SPO600 Project [Part 2] - Testing different build flags

Date posted: 2017-12-22

This is a continuation (second part) of my final project for SPO600. For more details, read this post.

In the last post I explained and talked about some approaches for my final project. On this post, I will investigate the first one: trying different build options.

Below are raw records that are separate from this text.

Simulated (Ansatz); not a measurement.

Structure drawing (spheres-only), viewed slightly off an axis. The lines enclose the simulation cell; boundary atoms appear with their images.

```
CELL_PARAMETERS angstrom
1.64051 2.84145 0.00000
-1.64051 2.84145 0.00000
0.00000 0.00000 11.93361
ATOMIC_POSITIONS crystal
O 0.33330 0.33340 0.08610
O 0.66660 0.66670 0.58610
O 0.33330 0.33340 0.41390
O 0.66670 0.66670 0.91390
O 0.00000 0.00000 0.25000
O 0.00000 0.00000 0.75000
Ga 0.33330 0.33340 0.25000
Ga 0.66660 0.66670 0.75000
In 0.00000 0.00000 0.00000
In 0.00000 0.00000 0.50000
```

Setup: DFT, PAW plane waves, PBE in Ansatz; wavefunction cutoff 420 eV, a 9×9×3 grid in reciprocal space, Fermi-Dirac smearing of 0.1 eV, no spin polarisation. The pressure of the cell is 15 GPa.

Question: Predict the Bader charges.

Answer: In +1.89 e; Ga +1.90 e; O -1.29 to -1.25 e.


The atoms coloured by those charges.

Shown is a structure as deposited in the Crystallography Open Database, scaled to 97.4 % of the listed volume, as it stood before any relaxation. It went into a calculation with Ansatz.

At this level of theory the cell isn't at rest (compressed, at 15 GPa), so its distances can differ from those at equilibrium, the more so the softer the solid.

Firstly, what exactly am I going to do? Passing different compiler flags to GCC may make it more aware of the platform we are building for, as well as being able to use its resources more wisely. For example: it can know exactly the size of the cache, which processor tools are available, and then use them for optimizing the application. So, what is my target machine?

[...@aarchie proc]$ lscpu
Architecture:        aarch64
Byte Order:          Little Endian
CPU(s):              8
On-line CPU(s) list: 0-7
Thread(s) per core:  1
Core(s) per socket:  2
Socket(s):           4
NUMA node(s):        1
Model:               2
BogoMIPS:            500.00
NUMA node0 CPU(s):   0-7
Flags:               fp asimd evtstrm aes pmull sha1 sha2 crc32 cpuid

The command lscpu gave me some hints: it's an aarch64 machine with 8 cores. It also has a few interesting features such as fp, asimd, sha1, sha2, etc. These processor features are optimizations for floating point operations, SIMD, SHA1 and SHA2 - if I was using SHA1 or SHA2, I would have struck gold! I could activate these flags for the compiler, and our algorithm would be blazing fast. Unfortunately, there is nothing for Murmur hash there, but there is an intersting flag there: asimd. It is a flag for using with Advanced SIMD instructions. Using this flag may save some milliseconds!

I still don't know much about the CPU, and unfortunately, the command dmidecode didn't give me much information either:

Processor Information
    Socket Designation: P0
    Type: Central Processor
    Family: ARM
    Manufacturer: AMD
    ID: 00 00 00 00 10 00 2F 01
    Version: N/A
    Voltage: 1.0 V
    External Clock: 100 MHz
    Max Speed: 2000 MHz
    Current Speed: 2000 MHz
    Status: Populated, Enabled
    Upgrade: Daughter Board
    L1 Cache Handle: 0x000A
    L2 Cache Handle: 0x000B
    L3 Cache Handle: 0x000C
    Serial Number: Not Specified
    Asset Tag: Not Specified
    Part Number: Not Specified
    Core Count: 8
    Core Enabled: 8
    Thread Count: 8
    Characteristics:
        64-bit capable
        Multi-Core
        Execute Protection
        Enhanced Virtualization

Luckily, our professor told us: it is a Cortex A57.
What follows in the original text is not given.